Analysing Indexes Part 2
Here's the next instalment, expect there to at least another two or three.
- I’m still only working with basic indexing
- No partitioning
- I’m not looking at xml indexes.
14.0 Collecting Raw Index usage data
- Collects table name, index name , reads and writes where there is a value for reads or writes
- Collect daily / hourly or as required
- The greater the granularity the greater volume of data collected
- Values stored in the dmv’s are cumulative so we have to store snapshots and query for weekly/daily/hourly differences to extract usage figures.
14.1 Table to store data – create in a monitoring database.

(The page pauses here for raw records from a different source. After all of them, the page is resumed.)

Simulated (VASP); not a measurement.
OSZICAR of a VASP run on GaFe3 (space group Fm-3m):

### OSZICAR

- It’s best to create a dedicated database to collect data, most DBA’s have their own database
- For the examples here we’ll assume it’s called ServerAdmin
|
--
-- create in ServerAdmin database
--
Use ServerAdmin;
go
IF EXISTS (SELECT * FROM sys.objects WHERE objectproperty(OBJECT_ID(N'[dbo].[tbl_IndexActivity]'),'IsUserTable') = 1)
DROP TABLE [dbo].[tbl_IndexActivity];
--
create table dbo.tbl_IndexActivity
(
TableName sysname not null,
IndexName sysname not null,
IndexType varchar(4) not null,
Reads bigint not null,
Writes bigint not null,
TheDate datetime constraint DF_IndexActivity_TheDate default getdate() not null
); |
14.2 Run this query in a scheduled job
- I don’t actually create a stored procedure here as I would have to create it within the monitored database, something I might not want to do.
|
--
-- Run this is the context of the database to be analysed
-- every night for daily stats
--
insert into ServerAdmin.dbo.tbl_IndexActivity(TableName,IndexName,IndexType,Reads,Writes)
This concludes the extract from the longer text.